Saturday, October 20, 2012

Orca and Ripoff Flicks

I've acknowledged The Big Picture as one of my favourite web series before, and its best moments often come in October when "MovieBob" does an annual feature called "Schlocktober." For a full month Bob gives us episodes on "obscure and/or bizarre horror and monster movies," basically ensuring that Christmas comes an extra four times a year for horror/monster movie nerds. This year Bob has decided to feature Orca as one of his movie picks, and the results are fantastic. Give the episode a watch below (major spoilers for Orca):

This video brings up a long-time curiosity of mine: movies that were green-lit strictly to feed off the popularity of blockbuster hits. One of my all time favourite films, Ridley Scott's 1979 masterpiece Alien, is perhaps the best example of this phenomenon. Dan O'Bannon's script was approved for production largely by virtue of the fact that Star Wars was an unprecedented hit in 1977, leading movie execs to say "People love space!" and fast track potential contenders for said space-fans' money. But the story of Alien is a serious diamond in the rough type scenario, as more often than not these "ripoff flicks" end up as poor shadows of the films that inspired them. Just watch Moonraker and you'll see what I mean.

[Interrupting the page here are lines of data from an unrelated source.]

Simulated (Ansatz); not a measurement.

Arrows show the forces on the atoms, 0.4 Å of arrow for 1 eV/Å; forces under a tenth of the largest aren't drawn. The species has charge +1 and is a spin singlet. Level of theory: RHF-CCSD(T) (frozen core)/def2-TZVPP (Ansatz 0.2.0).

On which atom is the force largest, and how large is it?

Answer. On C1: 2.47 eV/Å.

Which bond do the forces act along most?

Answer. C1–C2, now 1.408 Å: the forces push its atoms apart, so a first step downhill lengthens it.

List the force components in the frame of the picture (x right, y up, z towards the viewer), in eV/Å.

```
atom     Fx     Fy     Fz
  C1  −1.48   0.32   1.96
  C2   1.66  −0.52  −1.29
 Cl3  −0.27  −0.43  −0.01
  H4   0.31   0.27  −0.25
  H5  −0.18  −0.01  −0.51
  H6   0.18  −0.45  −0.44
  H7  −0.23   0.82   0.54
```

As Bob indicates in the video, the release of Jaws had a similar effect to that of Star Wars, and Orca was one of many attempts to steal Steven Spielberg's crown as the king of underwater horror (to date none have succeeded, IMHO). Another illustrious contender was Joe Dante's Piranha, a parody of the many Jaws imitations. It is notable both for being "the best of the Jaws ripoffs" in Spielberg's own estimation (source: Wikipedia), and because James Cameron made his directorial debut with the sequel, Piranha II: The Spawning. Also the hilarious 2010 remake, Piranha 3D, featured a 3D underwater nude ballet sequence that might be most exploitative thing ever filmed.

The ripoff flicks phenomenon has intrigued me for years because when things go right (see: all of the aforementioned examples besides Moonraker) it's the perfect confluence of the financial and artistic motivations behind filmmaking. Granted, things tend to go wrong more often than not (see: Moonraker), but the best examples make all of the worst movies worth it (others might not agree with me). Hell, the superhero film genre is itself an example of this phenomenon, and I'd watch Catwoman a hundred times if that's what it took to get The Dark Knight. I might revisit this subject in more depth in a future post, but for now it's enough to say that ripoff flicks present a more nuanced picture of the business side of filmmaking.